I am enjoying myself enormously. I drive away thinking about the things Nicky said. I play them over in my mind. But by the time I arrive home and then watch
ER
, my mini-epiphany has all drained away, and I go back to normal. I cannot imagine how any of my fellow agnostics will possibly be converted by the end of the course.

As the weeks progress, the timetable becomes routine. Dinner, a talk from Nicky, coffee and digestives, the small groups. But the hostile questions have now become slightly less combative. One agnostic, Alice, who is the financial manager of an Internet company and rides her horse every weekend in Somerset, admits to taking Nicky’s pamphlets away with her on business trips. She says she reads them on the plane and finds them comforting. We talk about the excuses we give our friends for our weekly Wednesday night absences. Some say they’re learning French. Others say they’re on a business course. There is laughter and blushing. I miss Week Three because I am reporting on wife-swapping parties in Paris. On Week Four, Nicky suggests I tell the group all about wife-swapping. The group asks me lots of questions. When I fill in the details, Nicky shakes his head mournfully. “What about the children?” he sighs. “So many people getting hurt.” He’s right. Nicky ends the night by saying to me: “I think it’s important that you saw something awful like that midway through Alpha.”

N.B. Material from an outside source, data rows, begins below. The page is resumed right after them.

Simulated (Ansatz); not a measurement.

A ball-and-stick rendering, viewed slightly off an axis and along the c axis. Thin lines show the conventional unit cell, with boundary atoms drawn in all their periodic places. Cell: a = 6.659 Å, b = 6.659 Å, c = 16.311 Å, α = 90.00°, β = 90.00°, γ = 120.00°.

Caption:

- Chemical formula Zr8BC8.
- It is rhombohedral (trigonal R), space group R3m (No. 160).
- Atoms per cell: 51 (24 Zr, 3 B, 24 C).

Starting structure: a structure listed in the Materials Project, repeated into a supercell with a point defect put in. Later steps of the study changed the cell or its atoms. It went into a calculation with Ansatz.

Week Five, and Nicky is onstage talking about answered prayers and how coincidences can sometimes be messages from God. He says he keeps a prayer diary and ticks them off when they are answered. As Nicky says these things, I think about how my wife and I were told we couldn’t have a baby. We went through fertility treatment for four years. Every month was like a funeral without a corpse. And then we did have a baby, and when Joel was born I thought of him as a gift from God.

The moment I think about this, I hear Nicky say the word “Joel.” I look up. Nicky is quoting from the book of Joel: “I will repay you for the years the locusts have eaten.”

Later, I tell the group what happened. “Ah,” they say, when I get to the part about us having a baby. “Ah,” they say again, when I get to the part about Nicky saying “Joel,” and then reading out an uncannily appropriate quote.

“Well?” I say.

“I don’t know.” Nicky smiles. “I think you should let it sit in your heart and make your own decision.”

“But what do
you
think?” I say.

“If I had to put a bet on it,” he says, “coincidence or message, I’d say definitely, yes, that was a message from God.”

The subject is changed.

“So?” says Nicky. “How was everyone’s week?”

Tony sits next to Alice. He is the most vociferous agnostic in the group. He always turns up in his business suit, straight from work, and has a hangdog expression, as if something is always troubling him.

“Tony?” says Nicky. “How was your week?”

“I was talking to a homosexual friend,” says Tony, “and he said that ever since he was a child he found himself attracted to other boys. So why does the Church think he’s committing a sin? Are you damned if you commit a sexual act that is completely normal to you? That seems a bit unfair, doesn’t it?”

There is a murmur of agreement from the group.

“First of all,” says Nicky, “I have many wonderful homosexual friends. There’s even an Alpha for gays running in Beverly Hills! Really! I think it’s marvelous! But if a pedophile said, ‘Ever since I was a child I found myself attracted to children,’ we wouldn’t say that that was normal, would we?”

A small gasp.

“Now, I am not for a moment comparing homosexuals with pedophiles,” Nicky continues, “but the Bible makes it very clear that sex outside marriage, including homosexual sex, is, unfortunately, a sin.” He says he wishes it wasn’t so, but the Bible makes it clear that gay people need to be healed.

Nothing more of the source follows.